Jeremie Zimmerman is co-founder of La Quadrature du Net, a civil liberties group focusing on promoting innovation, competition and fundamental freedoms in the online world.

He was speaking to Claire Davenport.

To read a shortened version of this interview, please click here. 

You were successful in lobbying the Parliament and the Council to allow people accused of Internet piracy the right to a trial. What do you hope to achieve in the run-up to the third reading on the telecoms package? 

This was a very difficult task and it took us a long time to convince Catherine Trauttman about the significance of this. At first we were a kind of whistleblower. We spotted that an amendment in the package was identical to the 'three-strike' approach in France, and we were told that we were being completely paranoid and were scaremongering. 

But then we got a letter from the AACD, the main lobby of French cinema and the main proponents of three strikes in France, which confirmed our suspicions. For us this was a smoking gun: we alerted our colleagues across Europe, press released it and after a lot of media attention, it became the war against file-sharing. 
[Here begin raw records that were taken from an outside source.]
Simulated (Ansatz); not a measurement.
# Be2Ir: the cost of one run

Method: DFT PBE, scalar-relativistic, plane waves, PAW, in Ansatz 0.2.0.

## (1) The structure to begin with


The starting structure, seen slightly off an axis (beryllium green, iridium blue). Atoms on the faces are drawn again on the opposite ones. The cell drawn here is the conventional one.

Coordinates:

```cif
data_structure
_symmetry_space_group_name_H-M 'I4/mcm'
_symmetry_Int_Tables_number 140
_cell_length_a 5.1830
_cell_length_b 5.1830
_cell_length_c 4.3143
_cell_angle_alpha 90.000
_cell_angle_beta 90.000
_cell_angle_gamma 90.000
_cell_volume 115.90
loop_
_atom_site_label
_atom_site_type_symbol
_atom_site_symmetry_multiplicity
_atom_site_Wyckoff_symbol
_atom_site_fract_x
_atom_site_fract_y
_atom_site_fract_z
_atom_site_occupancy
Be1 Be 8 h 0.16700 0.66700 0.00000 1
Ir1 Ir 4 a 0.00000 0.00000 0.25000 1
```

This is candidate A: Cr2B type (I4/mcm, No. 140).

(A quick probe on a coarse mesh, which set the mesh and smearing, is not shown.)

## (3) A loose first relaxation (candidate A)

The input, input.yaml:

France has just passed a controversial anti-piracy bill which allows a government agency to sanction people accused of illegal downloading. Why was there so much controversy surrounding this bill? 

There has been a tremendously long process surrounding the draft bill, called Hadopi 2. After months of wrangling about the bill in the National Assembly and the Senate, it now sits with a commission mixte paritaire, made up seven members of the Senate and seven members of the National Assembly who will make the final call on Hadopi in the coming week. 

This is like a thunderstorm, because nothing has been referred to the commission mixte paritaire since 1984, so it's a very strong sign of disagreement. 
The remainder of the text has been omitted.